In particular, when the hot-melt adhesive is used for hygienic materials, the content of the plasticizer for resins in the hot-melt adhesive is preferably 50% by mass or less, more preferably 40% by mass or less, even more preferably 30% by mass or less. The lower limit is preferably 5% by mass or more, more preferably 10% by mass or more.
The content of the amorphous propylenic polymer in the hot-melt adhesive is, from the viewpoint of the balance of pressure-sensitive adhesivity, tackiness and retentivity, preferably 5% by mass or more and 95% by mass or less, more preferably 10% by mass or more and 90% by mass or less, even more preferably 15% by mass or more and 85% by mass or less, further more preferably 20% by mass or more and 80% by mass or less.

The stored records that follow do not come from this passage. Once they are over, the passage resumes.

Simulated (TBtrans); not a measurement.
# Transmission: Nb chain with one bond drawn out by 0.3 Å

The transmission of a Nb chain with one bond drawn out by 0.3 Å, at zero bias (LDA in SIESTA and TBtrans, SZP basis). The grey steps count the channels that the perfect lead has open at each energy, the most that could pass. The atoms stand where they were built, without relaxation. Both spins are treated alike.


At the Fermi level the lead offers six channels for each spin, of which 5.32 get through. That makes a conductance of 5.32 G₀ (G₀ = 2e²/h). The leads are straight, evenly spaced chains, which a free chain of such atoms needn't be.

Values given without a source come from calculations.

The content of the thermoplastic resin or the polyolefinic polymer (BB) in the hot-melt adhesive is, from the viewpoint of pressure-sensitive adhesivity and tackiness expressibility, preferably 5% by mass or more and 95% by mass or less, more preferably 10% by mass or more and 90% by mass or less, even more preferably 15% by mass or more and 85% by mass or less, further more preferably 20% by mass or more and 80% by mass or less.
As in the above, when the plasticizer for resins of the present invention is targeted to use in a hot-melt adhesive, the plasticizer for resins, preferably the amorphous propylenic polymer can be used in the thermoplastic resin-containing hot-melt adhesive for the purpose of reducing the viscosity in melt of the hot-melt adhesive and imparting elongation characteristics thereto.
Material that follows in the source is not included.